Actually a guy had Dangerden engineer a waterblock using fins instead of the maze channel. He had NO temperature difference. DangerDen's designs seem to provide all the surface area needed. I have seen people build blocks like you proposed doing with quite a bit of success. I would say build one out of copperusing say a Gladiator which has tons of surface area.
 
I'm not sure I understand. Are you proposing to build a water block with a heatsink inside of it? If so, I think the restriction on water flow would *way* couterbalance any benefit you'd achieve from increased surface area. Original idea, though.
 
I agree with you. The water would not flow through each individual fin, it would just sit there. Don't think it would work very well.
 
I've built 4 coolers out of retail sinks for socket 370 chips. Cut the fins out (to a degree) and cover 3 sides with 1/8" alum. Put 2 nipples in the end and fill her with water. Can't say it's remarkable, but works very well. Never got one of the professionals to benchmark it either but I think anyone who's using one of them is satisfied.
 
What if i were to massage the areas between the fins on my heatsink to direct flow better, cause I am really stuck on the surface area increase here.
 
there is an article in the watercooling section of the front page about that DD thing I told you about. If you are interested in homemade blocks, http://www.spodesabode.com is the place to read about it as Spode and Surlyjoe(both seniors here) do some crazy stuff with the wierdest stuff. Definately worth a gander.
 
I think our own Joe C. was the one who asked Danger Den to make that one. Many people have done just what you suggested. The problem is that the water does not flow over all that surface area. it only really flows over the fins that are between the intake and outtake. What I would like to see is "fins" or "ridges" added to the maze block design. There is one in the tips section that has side by side maze chanels that looks good to me.
 
The water in my block, yes, i made it this weekend :) will have to flow over the fins of my heatsink. The way I put in the intake and exhaust water ports makes the water flow over all the fins. I am not new to building things, but I am new to this world of computer cooling and performance. I would be happy to post how well my creation works, but I need to know where to get the software (and what software to get) to test my new system. I know my aircooling setup was insufficient becuase I can look in my BIOS to see temps, it was in the mid 60's under load (counterstrike) with the case panel off. I would like to be able to monitor how much better my water cooling works.
 
How about putting fins on the TOP of the waterblock, not to get in the way of the nipples though. That way the case cooling could also help in cooling off the block too. Just my thoughts.
 
Tacoman667 (Jul 30, 2001 12:27 a.m.):
How about putting fins on the TOP of the waterblock, not to get in the way of the nipples though. That way the case cooling could also help in cooling off the block too. Just my thoughts.

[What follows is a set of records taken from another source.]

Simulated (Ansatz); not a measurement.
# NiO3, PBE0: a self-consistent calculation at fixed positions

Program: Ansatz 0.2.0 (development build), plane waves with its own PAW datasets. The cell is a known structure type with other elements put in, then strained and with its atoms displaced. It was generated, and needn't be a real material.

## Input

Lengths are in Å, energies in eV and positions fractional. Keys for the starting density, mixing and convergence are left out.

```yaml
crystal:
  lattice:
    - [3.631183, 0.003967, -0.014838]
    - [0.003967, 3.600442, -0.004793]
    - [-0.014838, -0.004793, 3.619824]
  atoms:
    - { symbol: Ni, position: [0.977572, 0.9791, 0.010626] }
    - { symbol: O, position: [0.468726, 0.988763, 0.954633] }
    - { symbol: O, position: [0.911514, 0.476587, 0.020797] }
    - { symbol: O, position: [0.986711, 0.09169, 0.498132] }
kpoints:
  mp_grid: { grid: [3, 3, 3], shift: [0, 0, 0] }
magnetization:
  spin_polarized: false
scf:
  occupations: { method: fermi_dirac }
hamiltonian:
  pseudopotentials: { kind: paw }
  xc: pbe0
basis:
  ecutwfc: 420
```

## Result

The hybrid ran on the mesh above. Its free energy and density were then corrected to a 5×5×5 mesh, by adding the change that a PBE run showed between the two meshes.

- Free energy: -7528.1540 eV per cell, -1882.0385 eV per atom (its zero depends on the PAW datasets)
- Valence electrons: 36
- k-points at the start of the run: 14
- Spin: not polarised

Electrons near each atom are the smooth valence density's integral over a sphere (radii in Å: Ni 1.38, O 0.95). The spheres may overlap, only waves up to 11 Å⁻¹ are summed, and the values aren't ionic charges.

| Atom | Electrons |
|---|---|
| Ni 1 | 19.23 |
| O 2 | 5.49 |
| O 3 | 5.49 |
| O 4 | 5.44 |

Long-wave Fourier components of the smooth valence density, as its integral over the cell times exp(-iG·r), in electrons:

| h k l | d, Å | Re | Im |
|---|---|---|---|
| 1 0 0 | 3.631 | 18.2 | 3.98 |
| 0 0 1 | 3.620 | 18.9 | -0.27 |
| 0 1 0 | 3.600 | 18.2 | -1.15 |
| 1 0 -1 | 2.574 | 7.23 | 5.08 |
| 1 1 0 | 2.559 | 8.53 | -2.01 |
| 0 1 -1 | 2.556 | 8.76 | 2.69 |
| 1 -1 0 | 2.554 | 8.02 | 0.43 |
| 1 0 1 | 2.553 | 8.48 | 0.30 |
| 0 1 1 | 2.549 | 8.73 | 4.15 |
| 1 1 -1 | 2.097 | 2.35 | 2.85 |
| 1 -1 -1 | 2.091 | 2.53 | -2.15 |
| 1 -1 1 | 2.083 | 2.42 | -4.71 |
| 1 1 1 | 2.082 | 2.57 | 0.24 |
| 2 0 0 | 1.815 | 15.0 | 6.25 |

....but if case air temperatures are higher than the water, it'll transfer heat to the waterblock -surface area increase works both ways, you know. But with some fans as well might be a good contingency plan against pump failure.

Fins work with any fluid that has lower conductivity than the hot surface -this includes water but water is a very viscous fluid compared to air and will be very hard to 'push' through fins and the like -powerful pumps will be needed. The specially machined Dangerden block William mention had really dense fins so no wonder they were close to useless. But with nearly 30x the conductivity of air, it needs just about that much less area for equal heat transfer. The next 'watersink' I'm gonna make will be using an old 486 heatsink, the type with sparsely placed fins.